Last time I talked about my experiences with the awful Aldi sling that pops up in their baby events: now, I’m going to actually start talking about some good slings! My first properly positive babywearing experiences.
I’d come to the conclusion: I want to wear my baby, and I don’t want to do it in this.
Even though Teddy was always a pretty good sleeper, I was not – I spent a large percentage of every night until he was approximately five months old, insomniacally browsing eBay and Mumsnet and researching every baby product under the sun. That included slings, and after lots and lots of reading, I decided on…
Carrier Number 2 – Close Caboo Lite
Oh, how I loved this sling.
I contemplated stretchy wraps for ages, in my middle of the night Googling. I loved how the babies all looked so contented in the pictures: snuggled up close, snoozing on their parents’ chests. Tightly wrapped and snug as a bug.
But I was just that little bit aware that I’m as uncoordinated as a carp on a climbing frame. I had no confidence whatsoever that I’d be able to take that long piece of material and get it to form anything remotely resembling a comfortable sling. The TICKS guidelines (see my previous post) would have gone out the window and my poor baby would be dangling somewhere around my knees, or so I theorised.
Then I remembered the Close Caboo, and how some of the women in my NCT group had tried it out before the babies were all born, and had raved about it. I had a look, and liked what I saw.
The Close Caboo Lite is somewhere between a stretchy wrap and a ring sling – it’s the same kind of soft, stretchy material as the wraps, but it has a little bit of structure to it.

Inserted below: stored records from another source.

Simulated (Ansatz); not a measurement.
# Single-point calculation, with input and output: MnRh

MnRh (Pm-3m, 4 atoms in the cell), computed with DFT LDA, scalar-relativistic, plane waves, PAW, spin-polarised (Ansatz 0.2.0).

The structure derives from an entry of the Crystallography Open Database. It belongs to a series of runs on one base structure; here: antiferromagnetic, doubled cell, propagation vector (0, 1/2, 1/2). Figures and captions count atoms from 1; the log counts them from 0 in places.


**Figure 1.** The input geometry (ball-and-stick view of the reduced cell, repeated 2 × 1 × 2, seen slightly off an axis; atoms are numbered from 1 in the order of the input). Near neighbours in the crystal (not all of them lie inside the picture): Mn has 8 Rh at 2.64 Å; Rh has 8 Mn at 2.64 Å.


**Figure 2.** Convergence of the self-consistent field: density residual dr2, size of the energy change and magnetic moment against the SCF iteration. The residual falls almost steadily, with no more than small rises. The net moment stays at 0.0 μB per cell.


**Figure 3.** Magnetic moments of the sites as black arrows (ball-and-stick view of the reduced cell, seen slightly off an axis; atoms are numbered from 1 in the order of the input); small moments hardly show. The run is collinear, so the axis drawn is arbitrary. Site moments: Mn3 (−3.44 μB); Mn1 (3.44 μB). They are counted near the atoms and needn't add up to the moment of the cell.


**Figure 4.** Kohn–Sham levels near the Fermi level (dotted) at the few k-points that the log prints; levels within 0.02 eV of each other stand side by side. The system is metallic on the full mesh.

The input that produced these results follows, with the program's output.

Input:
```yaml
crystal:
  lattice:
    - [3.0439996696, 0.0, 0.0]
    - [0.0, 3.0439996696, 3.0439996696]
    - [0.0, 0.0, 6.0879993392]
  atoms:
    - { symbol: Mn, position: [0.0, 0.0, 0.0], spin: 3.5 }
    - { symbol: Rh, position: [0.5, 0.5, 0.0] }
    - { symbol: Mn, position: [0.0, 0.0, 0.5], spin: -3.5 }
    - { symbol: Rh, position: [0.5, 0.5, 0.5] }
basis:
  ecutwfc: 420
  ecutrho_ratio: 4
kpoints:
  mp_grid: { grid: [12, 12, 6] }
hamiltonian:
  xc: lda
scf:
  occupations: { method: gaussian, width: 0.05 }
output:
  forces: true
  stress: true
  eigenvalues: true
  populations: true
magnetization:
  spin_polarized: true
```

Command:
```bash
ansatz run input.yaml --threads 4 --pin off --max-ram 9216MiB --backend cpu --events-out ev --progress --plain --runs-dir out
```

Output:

It’s actually in two parts: the stretchy part underneath, which is a big cross, threaded through sturdy rings with the cross fixed at the back so you don’t have to flip any material around. You put your baby in there, closely tucked into your chest with their legs in a perfect froggy position, tighten it all up using the rings to make sure they’re nice and snug, and, if you wish, tie the loose ends in a knot under their bottom (with smaller babies in particular, it’s quite secure enough leaving the ends untied). You then tie the big panel around both you and the baby for a bit of extra support. The material spreads out in a big, wide stretch over your shoulders, distributing the baby’s weight evenly so you don’t end up with a sore neck. The baby is easily held in the perfect position, high up and close enough to kiss.
Oh my goodness, how I loved this sling.
I’ve probably made it sound a lot more complicated than it actually is; it’s so, so easy. If I can manage it, anyone can. As soon as I put Ted in it, I felt so much happier than when I was using the Aldi carrier. He was so much closer to me, for a start – no random panels of material separating us. If I’d still been breastfeeding, that’s also possible in a Caboo, if you adjust the hold a little. I also felt very supported: I’d worried that I wouldn’t feel secure with something I had to tie and tighten myself, without any reassuring buckles and clips, but it all felt very safe. I had none of the shoulder and back pain I’d had with the Aldi carrier, even when I took Ted out in the sling for the best part of a day.
Ted loved it, too. The fabric is so soft and snuggly, he always seemed to love the feel of it next to his face. And, apparently, it was great for chewing and sucking on – I’d never be able to sell mine on, as it’s now got milky dribble stains that I doubt will ever wash out.
Ted was about a month old when the Caboo arrived, and I regularly used it until he was about six or seven months old. By that time, he was a bit heavy for it to be totally comfortable, as his weight was pulling on my shoulders, although he was still well within the weight limit of 15kg; something that probably wouldn’t be a problem for people with fewer back problems than me.
In fact, as Ted still isn’t quite at 15kg, according to my calculations, I’ve just dug out the Caboo and given him a quick go (he’s now fifteen months, just for reference’s sake). Not the most comfortable I’ve ever been, I must admit, as he immediately started wriggling to get his arms out, but it didn’t pull on my shoulders as much as I thought it would. It could still work as an emergency carrying measure, especially with a slightly more docile baby than Ted, or maybe just a sleepy one. I did, in fact, resort to the Caboo for a couple of nights when Ted was eleven months old and wouldn’t sleep at all, due to a lovely combination of sprouting six teeth in one go, and having hand, foot and mouth. Nothing was soothing him at all, but cuddling up in his old favourite sling managed to give him a couple of hours rest.
With the Caboo, I discovered a whole new level to my babywearing experience. Where the Aldi carrier introduced me to the whole concept and showed me hints of what I could do, it was the Caboo that really opened those doors. It was so comfortable, most of the time I barely felt Ted’s weight at all – even though he’s always been a right chunk. I could get to places that were difficult to access in the buggy, and I could calm and comfort a fractious, teething baby without my arms aching.
Depending on the retailer, the Close Caboo Lite comes in between £49.95 and £54.99, in a couple of colours. Traditional stretchy wraps that you tie yourself are usually quite a bit cheaper, but I found the ease of the Caboo made the price difference worth it, for someone as (poetically) cack-handed as me. Now I’m more confident with babywearing, if I have another baby I’d probably try a stretchy wrap, but I’ll be hanging onto the Caboo anyway. If nothing else, it’s a perfect sling for babywearing beginners.